We've been impressed with the quality of images from Pentax's recent SLRs, which strike a good balance between detail and noise visibility, and on the whole the K-1 maintains that standard. Low- to medium-sensitivity images have lots of detail, with fine-textured noise building up towards the higher ISO values. The results at ISO6400 are very good, with lots of detail and little noise. Detail levels start to slide at around ISO25,600, but the images are still decent.
Even the results at ISO102,400 and ISO204,800 are okay, but they look more like the results of expansion settings than native values. At a relatively small size on-screen some darker areas are badly smudged, and elements in the JPEGs have a slight diffuse glow. Step down to ISO51,200/25,600 and there's a marked improvement – images look pretty good at A3 size, with just a fine texture of luminance noise visible in raw and JPEG files.
Colour-wise the K-1 produces vibrant images at the default settings. As usual there's an option to boost the saturation of JPEGs if you like, but I suspect that most K-1 users will prefer to process the raw files to get things looking just as they want them. Nevertheless, it's nice to be able to give JPEGs a bespoke look, and I like the results that are produced when saturation is reduced and contrast boosted in-camera.
As with the K-3 II, there's a boost to detail resolution and an improvement in colour gradation when the K-1's Pixel Shift Resolution system is employed, but it's only just visible in images viewed at 100%. The impact is subtle, and there's a significant boost in file size (but not image size), with raw files typically jumping from around 43MB to 155MB.
As promised by Pentax, activating the Motion Correction option enables both handheld shooting and the capture of scenes containing moving objects. Without Motion Correction the moving water of a river is flecked red, green and blue, but with it the water looks natural.
I shot a wide range of subjects during my testing, and I didn't come across any instances when I needed to use the AA filter simulator system.
Pentax cameras and lenses aren't the natural choice of sports photographers, as they're not known for their automatic focusing speed. With the right lens the K-1's AF system can be pretty snappy, but it can't keep up with children moving around quickly, or a bounding dog. I shot several sequences of images of a dog running towards me, and even though the active focus point was on the dog's face, the sharp point is further down its body – if the dog slowed to a walk the K-1 was able to keep up.
Switching to live view mode, the contrast detection system delivers a typical non-hybrid focusing SLR experience – it's slow, and adjusts backwards and forwards before settling on the target. Anyone shooting video is advised to stick with manual focusing if they need to adjust focus during recording.

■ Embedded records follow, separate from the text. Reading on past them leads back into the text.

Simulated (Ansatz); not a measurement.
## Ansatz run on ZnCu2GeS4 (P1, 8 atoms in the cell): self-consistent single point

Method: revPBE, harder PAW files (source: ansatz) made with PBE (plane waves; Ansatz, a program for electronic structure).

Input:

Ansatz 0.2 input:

In other respects the K-1 produces high-quality video footage, with good detail levels and pleasant colours.
The K-1's Multi-segment metering system can be a little unpredictable – in some instances it produces perfect exposures with no intervention, but on other occasions fairly extreme exposure adjustment is required. When shooting a peacock against a background of sunlit grass, for example, I found I had to dial in +1.7EV compensation to get the bird anywhere close to correctly exposed; even switching to centre-weighted metering didn't solve the problem.